“Cash is still king when it comes to illicit finance, and that is not likely to change,” says Chainalysis researcher Kim Grauer.
The coming year is likely to see crypto related crime reduce to an ever smaller share of the overall industry as law enforcement takes greater advantage of the transparency provided by blockchain technology, says Kim Grauer, Director of Research at Chainalysis.
According to a January 6 report from Chainalysis, the growth of legitimate cryptocurrency usage is “far outpacing the growth of criminal usage.” The share of cryptocurrency transaction volume associated with illicit activity has never been lower, representing just 0.15% of transaction volume in 2021.
She told Cointelegraph that barring any “outlier criminal events,” she expected that the growth of legitimate crypto usage over illegitimate usage would continue to accelerate through 2022.
She said that things are looking hopeful in the space as “the illicit share of transaction volume continues to fall” and “the narrative that crypto is primarily a means for criminals to transact is finally being put to bed.”
Law enforcement wins continue to demonstrate to bad actors that cryptocurrency’s inherent transparency makes it an undesirable means for transferring illicit funds. Cash is still king when it comes to illicit finance, and that is not likely to change.

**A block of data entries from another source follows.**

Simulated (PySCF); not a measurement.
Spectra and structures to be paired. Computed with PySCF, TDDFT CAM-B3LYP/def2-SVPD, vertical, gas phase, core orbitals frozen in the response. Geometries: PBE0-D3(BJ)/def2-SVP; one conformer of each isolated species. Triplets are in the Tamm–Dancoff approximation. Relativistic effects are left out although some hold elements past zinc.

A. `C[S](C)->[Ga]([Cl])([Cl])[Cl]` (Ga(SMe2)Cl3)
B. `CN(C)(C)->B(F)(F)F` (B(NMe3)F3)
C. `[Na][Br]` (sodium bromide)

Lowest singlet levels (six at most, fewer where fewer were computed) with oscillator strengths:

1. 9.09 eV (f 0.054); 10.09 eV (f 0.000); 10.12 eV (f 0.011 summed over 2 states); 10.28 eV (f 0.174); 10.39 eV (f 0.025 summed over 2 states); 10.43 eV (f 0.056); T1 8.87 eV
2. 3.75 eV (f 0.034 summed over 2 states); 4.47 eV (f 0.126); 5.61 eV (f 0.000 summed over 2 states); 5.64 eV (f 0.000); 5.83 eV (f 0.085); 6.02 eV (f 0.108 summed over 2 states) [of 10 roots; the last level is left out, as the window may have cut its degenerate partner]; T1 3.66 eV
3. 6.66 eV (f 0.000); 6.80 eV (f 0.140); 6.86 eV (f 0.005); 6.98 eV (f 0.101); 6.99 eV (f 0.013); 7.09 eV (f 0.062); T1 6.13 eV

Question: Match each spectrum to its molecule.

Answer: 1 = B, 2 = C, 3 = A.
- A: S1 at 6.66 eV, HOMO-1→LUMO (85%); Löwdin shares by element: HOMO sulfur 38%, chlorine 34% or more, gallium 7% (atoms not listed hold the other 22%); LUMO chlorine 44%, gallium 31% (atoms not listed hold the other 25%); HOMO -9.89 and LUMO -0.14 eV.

During 2021, rug pulls became crypto-criminals' scam of choice. Scamming revenue rose 82% in 2021 to $7.8 billion, with over $2.8 billion of this total coming from rug pulls alone.
However, Grauer said that this doesn’t necessarily indicate rug pulls will remain the most prevalent scam during 2022. Rather, criminals are likely to “abuse newer technologies” like DeFi, NFTs and DAOs as the space moves towards web3.
We saw this [in 2021] especially with DeFi, where criminals not only targeted DeFi platforms for attacks such as through hacks or rug pulls, but started increasingly using DeFi platforms to launder money.
Additionally, Grauer suggested that while she didn't expect a potential crypto bear market would affect the rate, or type, of crypto crime, a major financial recession or depression could.
“When you consider overall economic markets — not just crypto — recessions and depressions can drive an increase in criminal activity,” she said.
During 2021, law enforcement agencies around the world had many notable successes. In Nov. 2021, the IRS Criminal Investigations announced that it had seized over $3.5 billion worth of cryptocurrency in 2021 from non-tax investigations.
While the proportion was lower, cryptocurrency-based crime actually hit a new all-time high in 2021, with illicit addresses receiving $14 billion over the course of the year, up from $7.8 billion in 2020 according to Chainalysis.